Hi Gerri,
This is more of a small feature request than an actual question. I plan to use PROOF’s dataset mechanism on our Tier3. This works more or less already using the PQ2 tools, there’s just one annoyance.
It seems that TProof::VerifyDataSet(…) called by pq2-verify picks the “main” TTree from the dataset files “randomly”. Well, it’s definitely not picking them at random, but it’s always picking the “wrong” TTree for our files. We usually have a number of TTrees in our ntuples, as we save some metadata in TTree format as well. Of course these metadata trees usually only have 1-2 entries per file.

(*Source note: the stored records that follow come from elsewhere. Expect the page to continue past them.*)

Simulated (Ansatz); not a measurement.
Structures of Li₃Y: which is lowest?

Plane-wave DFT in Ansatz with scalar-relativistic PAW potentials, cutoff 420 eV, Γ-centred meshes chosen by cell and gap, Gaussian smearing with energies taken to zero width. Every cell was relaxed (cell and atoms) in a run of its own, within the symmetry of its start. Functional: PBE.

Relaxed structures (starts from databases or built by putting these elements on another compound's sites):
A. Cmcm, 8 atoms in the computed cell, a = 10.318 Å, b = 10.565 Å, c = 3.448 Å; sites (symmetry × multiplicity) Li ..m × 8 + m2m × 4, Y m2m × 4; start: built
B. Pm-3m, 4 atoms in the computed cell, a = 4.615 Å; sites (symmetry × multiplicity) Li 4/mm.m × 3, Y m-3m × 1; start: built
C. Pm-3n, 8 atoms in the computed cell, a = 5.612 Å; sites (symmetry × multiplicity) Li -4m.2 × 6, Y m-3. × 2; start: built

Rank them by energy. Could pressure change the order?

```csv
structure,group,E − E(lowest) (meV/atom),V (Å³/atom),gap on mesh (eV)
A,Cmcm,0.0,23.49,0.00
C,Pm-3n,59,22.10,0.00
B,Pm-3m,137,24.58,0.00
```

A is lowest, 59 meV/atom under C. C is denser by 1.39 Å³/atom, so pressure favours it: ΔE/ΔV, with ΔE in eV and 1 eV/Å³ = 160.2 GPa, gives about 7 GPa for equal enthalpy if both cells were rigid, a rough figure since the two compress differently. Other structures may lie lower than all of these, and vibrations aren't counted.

So what I end up with is a database configuration that has let’s say 600 files in a dataset, and claims that I have ~700 events in these files. Of course I have more like 7M events in them.
It’s not a big issue, as PROOF still happily runs on these datasets as long as I specify to TProof::Process(…) which TTree I want to use. It’s just a data management issue. It would be easier to look at the locally available datasets if there was a simple way of storing the actual number of events in them.
From a user perspective I’d suggest using the same formalism as with TProof::Process(…). So if a user wants to use a specific TTree for the event count, (s)he should ask for the verification of the dataset with a name like this: “/default/me/myDataSet#MyTree”.
Cheers,
Attila